African Americans and people of African descent have been a part of Virginia’s—and America’s—story since European colonization of the North American continent began. Yet the contributions of African Americans often have been ignored, obscured, or underappreciated by those who recorded history. In observance of Black History Month, the Library of Virginia and Dominion Energy honor distinguished Virginians, past and present, as Strong Men & Women in Virginia History for their important contributions to the state, the nation, or their professions. These individuals demonstrate how African Americans have actively campaigned through education and advocacy for better lives for all Americans.
The Library started honoring notable African Americans in 2007, drawing from the Library’s Dictionary of Virginia Biography. Short online biographies were published during African American History Month to highlight the achievements of African American Virginians who had been ignored by the history books. In 2009 the Library partnered with Capital One to expand the program, which was renamed African American Trailblazers in Virginia History, and included a poster sent to schools, a traveling exhibition hosted by public libraries, and a public celebration recognizing the honorees. The Library also began sponsoring an annual student essay contest. African American Trailblazers honored distinguished Virginians throughout the state’s history who served as powerful examples of individuals who refused to be defined by their circumstances and who persevered during challenging times. In 2013 the Library’s African American Trailblazers program merged with Dominion Energy’s Strong Men & Women: Excellence in Leadership series to create the Strong Men & Women in Virginia History program.
Resource materials for Strong Men & Women in Virginia History are available online through the Library of Virginia. Educators may also request a set of materials through our contact us page. The Strong Men & Women program mails free educational posters, and two copies of a panel exhibition travel across the state to dozens of public libraries, museums, and schools. Last year, the education department at the Library of Virginia created an interactive online component of Strong Men & Women in Virginia history. Virginia Changemakers features short biographies of Virginians that have been honored through the Library of Virginia’s signature programs Strong Men and Women in Virginia History (celebrating Black History Month), Virginia Women in History (celebrating Women’s History month), and New Virginians (celebrating the state’s diverse immigration history).
Dominion Energy and the Library of Virginia co-sponsor an annual student essay contest where high school students in Virginia are invited to honor outstanding African Americans. Four winning essays are chosen, one each from four regions in the state (Northern, Central, Eastern, and Western). Each winner receives an Apple MacBook and $1000 for their school, and is invited to read their winning essay at the annual Strong Men & Women in Virginia history awards program. Past essays have addressed questions around voting rights, perseverance, fairness, and more. This year’s contest winners are Massaponax High School senior Rebekah Bautista, Great Bridge High School senior Jy’Mir Starks, Forest Park High School senior Ilaria Cabell, and Gate City High School senior Ava Seagle. Read their winning essays here.
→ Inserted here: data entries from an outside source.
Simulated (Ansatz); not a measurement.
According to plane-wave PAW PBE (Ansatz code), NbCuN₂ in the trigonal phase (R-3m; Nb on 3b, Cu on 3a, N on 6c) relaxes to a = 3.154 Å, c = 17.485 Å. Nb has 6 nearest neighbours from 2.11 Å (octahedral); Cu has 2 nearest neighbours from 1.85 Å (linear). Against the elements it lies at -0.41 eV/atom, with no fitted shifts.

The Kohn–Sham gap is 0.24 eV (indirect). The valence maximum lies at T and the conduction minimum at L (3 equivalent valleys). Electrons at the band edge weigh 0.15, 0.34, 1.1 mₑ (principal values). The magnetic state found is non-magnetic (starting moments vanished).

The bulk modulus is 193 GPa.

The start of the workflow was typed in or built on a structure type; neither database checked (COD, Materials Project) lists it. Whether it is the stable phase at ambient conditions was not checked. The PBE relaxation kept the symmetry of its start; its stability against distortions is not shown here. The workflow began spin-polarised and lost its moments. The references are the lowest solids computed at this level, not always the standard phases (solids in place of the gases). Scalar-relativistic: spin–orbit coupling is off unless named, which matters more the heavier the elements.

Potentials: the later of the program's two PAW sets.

Do you know an African American Virginian who changed the way others think? Would you like to encourage students to learn more about African American role models? This is your opportunity to tell us about one of Virginia’s outstanding citizens, past or present. Anyone can nominate here. We highly encourage school classes to nominate; if a class’s nominee is chosen, the nominating teacher will be eligible to receive $250 toward school supplies or instructional materials, along with a complimentary three-volume set of the Dictionary of Virginia Biography (a $150 value) for the school library. The teacher and class will also be recognized at the Strong Men & Women reception in Richmond. This is a chance to let students be historians and participate in the commemoration of worthy accomplishments!
This year’s honorees include judge and musician Marcus D. Williams; community activist Penny J. Franklin; chemical engineer and inventor Joycelyn S. Harrison; government official Kaci M. Easley; and football player and philanthropist Torrey Smith.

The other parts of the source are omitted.